Monday, 23 June 2014

All about Fiscal Deficit

Definition of 'Fiscal DeficitWhen a government's total expenditures exceed the revenue that it generates (excluding money from borrowings).


Now let us understand what Revenues and expenditures are :

Every family needs to plan their budget so that they don’t go in to the deficit trap. In ideal conditions revenues should always exceed the expenditures.

How revenues are generated:
Tax Revenues: These are those revenues that are generated through the taxes levied on public such as Income Tax, Corporate Tax, Wealth Tax, Fringe benefit taxes (these all are direct taxes i.e. levied on the individual directly), there are some other taxes which in turn are sources of govt. revenues such as, VAT, custom duty, excise duty, service tax (these are types of indirect taxes).
Grants and aids: India enjoys a special love of nature resulting in floods, droughts, lovely Tsunamis (lol), cyclones etc etc etc… So India gets different Grants and Aids from the World banks, ADBs, big boy US, or anybody who wishes to help.

Fines and Penalties: remember that traffic walle bhaiya, sometimes he refuses your chai paani k lie lelo help, All those times the income goes in to govt’s pockets.

Expenditures:
As India is a developing country here Ameer is more Ameer and Gareeb is more Gareeb concepts follow so Govt. has to spend on the different Rajiv Gandhis, Mahatma Gandhis and Pradhan mantris scheme(MNERGA,JNNURAM,PDS schemes etc..).

India is lucky with some peaceful neighbors in the vicinity so India has to spend a chunk of revenues for Defense (Unplanned expenditure).

FRBM Act(Fiscal Responsibility and Budget Management act):
As per the target, revenue deficit, which is revenue expenditure minus revenue receipts, have to be reduced to nil in five years beginning 2004-05. Each year, the government is required to reduce the revenue deficit by 0.5% of the GDP.

How Fiscal Deficit is harmful-

Debt Trap-Fiscal deficit is a type of Debt trap, It creates a deficit which can be filled by extra borrowings or increased taxes creating burden on economy or extra debt

Inflation- The money released by the govt. for different schemes never reaches to the needy and is transferred to the pockets of middlemen who can now buy a new merc or chunks of gold which leads to inflation.

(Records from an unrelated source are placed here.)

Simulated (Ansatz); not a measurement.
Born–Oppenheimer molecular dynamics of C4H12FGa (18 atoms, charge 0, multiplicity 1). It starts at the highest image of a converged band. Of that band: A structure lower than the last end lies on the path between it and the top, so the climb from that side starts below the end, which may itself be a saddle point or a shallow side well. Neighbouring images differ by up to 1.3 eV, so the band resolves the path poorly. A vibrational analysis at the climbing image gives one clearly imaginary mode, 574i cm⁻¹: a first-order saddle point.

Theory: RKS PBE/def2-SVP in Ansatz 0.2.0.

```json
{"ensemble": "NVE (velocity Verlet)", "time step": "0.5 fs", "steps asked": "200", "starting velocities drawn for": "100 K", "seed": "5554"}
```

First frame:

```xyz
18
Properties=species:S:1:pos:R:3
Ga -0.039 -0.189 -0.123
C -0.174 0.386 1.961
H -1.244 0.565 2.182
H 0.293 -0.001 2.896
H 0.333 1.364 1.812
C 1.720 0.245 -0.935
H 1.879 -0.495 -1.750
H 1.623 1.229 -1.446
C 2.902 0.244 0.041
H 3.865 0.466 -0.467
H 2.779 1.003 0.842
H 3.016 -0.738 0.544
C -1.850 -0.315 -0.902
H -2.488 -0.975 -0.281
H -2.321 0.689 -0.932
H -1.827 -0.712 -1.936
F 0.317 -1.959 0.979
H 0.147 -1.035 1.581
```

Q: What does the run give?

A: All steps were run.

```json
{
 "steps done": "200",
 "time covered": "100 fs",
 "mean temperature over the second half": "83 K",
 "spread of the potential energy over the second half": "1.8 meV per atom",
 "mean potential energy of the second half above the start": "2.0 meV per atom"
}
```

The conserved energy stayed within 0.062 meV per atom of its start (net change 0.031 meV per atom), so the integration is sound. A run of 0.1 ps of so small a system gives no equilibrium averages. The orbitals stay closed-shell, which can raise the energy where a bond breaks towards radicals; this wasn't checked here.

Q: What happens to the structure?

Black money- Now the money that is with the bribe masters cannot be in India because of Income tax officials’ fear so they are transferred to Tax heavens i.e. so called Swiss Banks, this create a shortfall of Taxes in India creating a poor Tax collection.
How Fiscal Deficit is not harmful-

Fiscal deficit occurs when govt. spends more in the fiscal year as compared to the revenues generated in the period, If all that Yojanas mentioned earlier turnout to be a success will create more employment, better health of the people, better infrastructure and will eventually leads to a prosperous economy, that will help to curb the Financial Deficit in the coming years.